Two years ago in Vancouver, five Canadian poets got together for a panel discussion on the state of the art, and tried to hash out whether Margaret Atwood’s seminal CanLit study Survival has energized or inhibited Canadian writing. Over the past several months, the website Northern Poetry Review has been posting the papers presented at the discussion by the individual panelists – Barbara Nickel, Chris Patton, Ross Leckie, Stephanie Bolster, and Eric Miller.

And now, poet, critic, and regular Q&Q contributor Zach Wells has capped the discussion with his own thoughts on Survival, contemporary poetry, and the panelists’ papers.

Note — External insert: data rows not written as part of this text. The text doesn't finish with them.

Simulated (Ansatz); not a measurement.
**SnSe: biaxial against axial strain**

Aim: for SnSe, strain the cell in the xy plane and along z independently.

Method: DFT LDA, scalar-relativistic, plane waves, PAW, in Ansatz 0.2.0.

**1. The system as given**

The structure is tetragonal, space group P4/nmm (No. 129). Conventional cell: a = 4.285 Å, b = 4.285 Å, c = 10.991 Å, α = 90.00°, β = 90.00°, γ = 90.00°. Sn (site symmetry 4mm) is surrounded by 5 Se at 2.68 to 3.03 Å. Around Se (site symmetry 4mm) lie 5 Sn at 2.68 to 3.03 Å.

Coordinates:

There are probably too many highlights to pull out of Wells’ piece – we really recommend reading the entire thing – but we’ll grab a couple of thought-provokers anyway.

Hermeneutic (as opposed to evaluative or aesthetic) criticism has certainly long been a stock-in-trade of the academic study of literature. It is not in and of itself a wrongheaded way to plumb a poem — unless we make the mistake of placing it ahead of artistic merit as grounds for close reading. In order for a book’s themes to gain a purchase on our imaginations — without benefit of scholarly intervention — it must first give us a thrill of emotional and aesthetic pain or pleasure.

[…]

Whatever the case, we cannot let Atwood off the hook for her role in disseminating and legitimizing the study of a nation’s literature through the lens of a single overarching theme, particularly now that her dated piece of nationalist propaganda, at best a historical curiosity, has been re-issued. It’s heartening to read these panel contributions and realize that poets with such different backgrounds and sensibilities can more or less agree that the victim morality of Survival has done more harm than good to the cause of Canadian poetry, both at home and abroad.

[…]

The most comforting – and consequently most harmful – idea in Survival is that literature can be the product of a nation, when in fact a country’s poetry should be one of the things that shapes it. America did not produce Whitman as much as Whitman has created America – as, for that matter, has Emily Dickinson in a completely different way.